The cotton market closed sharply higher Wednesday amid an ailing U.S. dollar, bullish performances in the grains and persisting hot-and-dry conditions in West Texas. The decline in the dollar is being precipitated by certain trader’s views over the civil unrest in the U.S. and the amounts of government stimulus now considered exorbitant.
Hot-and-dry conditions are now being seen in South America, as well as across the U.S. Upper Midwest. Those field conditions have combined to jump corn to new life-of-contract highs. Obviously, such strength is also encouraging cotton higher. Yet, the direct situation in West Texas seems not to be abating. The short-term weather forecast calls for some potential light rain this week across the Lubbock area, but whatever amount falls it will not be enough to break the drought.

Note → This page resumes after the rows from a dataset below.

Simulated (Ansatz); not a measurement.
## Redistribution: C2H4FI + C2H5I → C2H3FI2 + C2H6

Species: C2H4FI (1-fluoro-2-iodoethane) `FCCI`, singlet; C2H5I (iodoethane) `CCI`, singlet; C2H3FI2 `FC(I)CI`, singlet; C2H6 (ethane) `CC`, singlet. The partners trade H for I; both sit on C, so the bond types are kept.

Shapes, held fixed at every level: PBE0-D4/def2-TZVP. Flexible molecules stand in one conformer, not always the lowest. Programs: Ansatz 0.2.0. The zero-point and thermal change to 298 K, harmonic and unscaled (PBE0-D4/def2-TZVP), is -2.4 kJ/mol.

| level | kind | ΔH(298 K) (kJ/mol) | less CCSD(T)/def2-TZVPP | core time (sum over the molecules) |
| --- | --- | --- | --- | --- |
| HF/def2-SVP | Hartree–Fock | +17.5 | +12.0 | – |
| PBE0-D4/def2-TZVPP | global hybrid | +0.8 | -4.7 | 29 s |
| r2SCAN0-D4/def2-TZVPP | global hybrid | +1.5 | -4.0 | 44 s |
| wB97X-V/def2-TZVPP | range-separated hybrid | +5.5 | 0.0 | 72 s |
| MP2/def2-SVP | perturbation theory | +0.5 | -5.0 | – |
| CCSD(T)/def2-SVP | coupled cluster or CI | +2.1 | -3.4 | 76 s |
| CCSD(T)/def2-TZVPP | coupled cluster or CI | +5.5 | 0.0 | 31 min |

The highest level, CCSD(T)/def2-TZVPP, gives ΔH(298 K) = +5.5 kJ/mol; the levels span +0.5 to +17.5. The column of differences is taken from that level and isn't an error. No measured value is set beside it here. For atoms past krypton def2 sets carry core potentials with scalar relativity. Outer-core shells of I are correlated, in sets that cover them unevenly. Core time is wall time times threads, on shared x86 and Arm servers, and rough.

Thursday, USDA will issue its weekly export-sales. Last week saw strong sales with Vietnam as the top buyer. Given the dollar has been declining over the past week, hopefully sales will be stout yet again.
Interesting to note that in recent days as prices have been rising, open interest (the total number of all participants) has been declining. This is a classic depiction of short-covering traders. In other words, traders who have previously placed short-sided bets on the market are now scrounging to cover those with net buying.
Thursday, May cotton closed at 84.20 cents, up 2.38 cents, July settled at 85.52 cents, up 2.33 cents and December ended at 82.71 cents, up 1.25 cents; estimated volume was 55,050 contracts.